Man or Astro-Man? has a shtick, one that is no less hokey than an Ed Wood flying saucer, yet one that enhances rather than dilutes the visceral power of the group's surf-infused instrumental rock. The core of the band's gimmick, more or less: Four TV-weaned extraterrestrials dwelling in the future are jettisoned back in time to circa 1992 and dropped into the small-town confines of Auburn, Alabama, a college burg located between Montgomery and Atlanta, Georgia. From their abandoned home planet, they receive aural transmissions that sound amazingly similar to the reverb-drenched surf-guitar splashes made in the early Sixties by the likes of Dick Dale, the Ventures, and the Surfaris. Those transmissions are then relayed by the band to the masses via live performance and studio recordings. Or something like that.

Subscribe to such goofiness if you want, or opt for a more plausible explanation of origin (for instance, four college-age, record-hording, B-movie-addicted guys form a sci-fi surf band to combat small-town boredom and give themselves silly pseudonyms such as Birdstuff, Star Crunch, and Coco the Electronic Monkey Wizard).

Either way, one fact remains: Man or Astro-Man? rests at the apex of the instrumental surf-guitar revival, which began at the turn of the Nineties and was spearheaded by San Francisco's Lone Ranger-masked Phantom Surfers and the now-defunct Canadian trio Shadowy Men on a Shadowy Planet. But where the former bang out fanatically authentic re-creations of Sixties-era surf-riding grooves, and the latter crafted a quirky, unique sound that often shimmied beyond the confines of the genre, Man or Astro-Man? rides a different kind of wave, conceptually and sonically.

Star Crunch's guitar lines are slathered in echo and reverb yet hit harder than most other wobbly surf offerings, striking a balance between the intricate picking of Dick Dale and the aggressive power-chord attack of Link Wray. Drummer Birdstuff and bassist Coco the Electronic Monkey Wizard lay down a massive bedrock of rhythm, fatter and deeper than your average pack of treble-kings. And woven into the group's instrumentals are voice-overs and dialogue lifted from a bevy of sci-fi and beach films from the Fifties and Sixties, which imbue their bulldozing soundscapes with elements of Cold War paranoia, anti-surfer bigotry, and science run amuck.

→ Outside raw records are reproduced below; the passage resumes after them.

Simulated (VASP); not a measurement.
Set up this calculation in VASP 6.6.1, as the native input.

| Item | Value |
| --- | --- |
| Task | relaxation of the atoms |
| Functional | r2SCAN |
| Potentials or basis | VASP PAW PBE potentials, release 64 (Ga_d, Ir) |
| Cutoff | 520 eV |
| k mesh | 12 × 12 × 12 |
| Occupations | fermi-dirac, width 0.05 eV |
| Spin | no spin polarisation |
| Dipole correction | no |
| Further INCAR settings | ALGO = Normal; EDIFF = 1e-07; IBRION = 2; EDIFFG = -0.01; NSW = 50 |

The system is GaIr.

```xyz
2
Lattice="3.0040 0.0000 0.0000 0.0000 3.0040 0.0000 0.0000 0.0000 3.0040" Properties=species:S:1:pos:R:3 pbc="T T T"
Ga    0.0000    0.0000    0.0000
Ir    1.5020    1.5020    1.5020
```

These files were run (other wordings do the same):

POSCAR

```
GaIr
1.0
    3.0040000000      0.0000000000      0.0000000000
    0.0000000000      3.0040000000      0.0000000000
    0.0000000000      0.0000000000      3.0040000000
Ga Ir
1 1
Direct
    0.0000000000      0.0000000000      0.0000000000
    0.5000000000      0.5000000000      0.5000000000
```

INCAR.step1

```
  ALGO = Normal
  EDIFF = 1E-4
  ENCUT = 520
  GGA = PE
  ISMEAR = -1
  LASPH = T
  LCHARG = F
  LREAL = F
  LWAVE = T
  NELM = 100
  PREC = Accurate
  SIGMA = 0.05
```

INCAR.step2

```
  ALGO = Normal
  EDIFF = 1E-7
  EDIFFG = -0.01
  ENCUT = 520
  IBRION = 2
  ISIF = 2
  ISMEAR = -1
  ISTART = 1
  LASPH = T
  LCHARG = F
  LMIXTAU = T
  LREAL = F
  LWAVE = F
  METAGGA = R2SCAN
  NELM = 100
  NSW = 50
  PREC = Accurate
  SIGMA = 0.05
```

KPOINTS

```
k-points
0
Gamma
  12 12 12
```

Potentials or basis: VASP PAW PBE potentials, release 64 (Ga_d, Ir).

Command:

Since forming in 1992, Man or Astro-Man? has released a nearly inhuman amount of music, including eight albums and close to twenty-five EPs and singles, and have contributed to a slew of compilation and tribute albums, from Schoolhouse Rocks to the Henry Mancini fete Shots in the Dark. Through them all -- beginning with the debut long-player Is It ... Man or Astro-Man? on up to the new Experiment Zero -- the band has maintained an extremely high level of quality (as well as boasting a gift for left-field song titles, e.g., "Philip K. Dick in the Pet Section of a Wal-Mart"). And thanks to the heavy rotation given to vintage surf nuggets such as Dick Dale's "Miserlou" and the Lively Ones' "Surf Rider" in the film Pulp Fiction, Man or Astro-Man? and the thousands of other nuevo surf groups that dot the globe would appear on the verge of breaking from their indie-label underground.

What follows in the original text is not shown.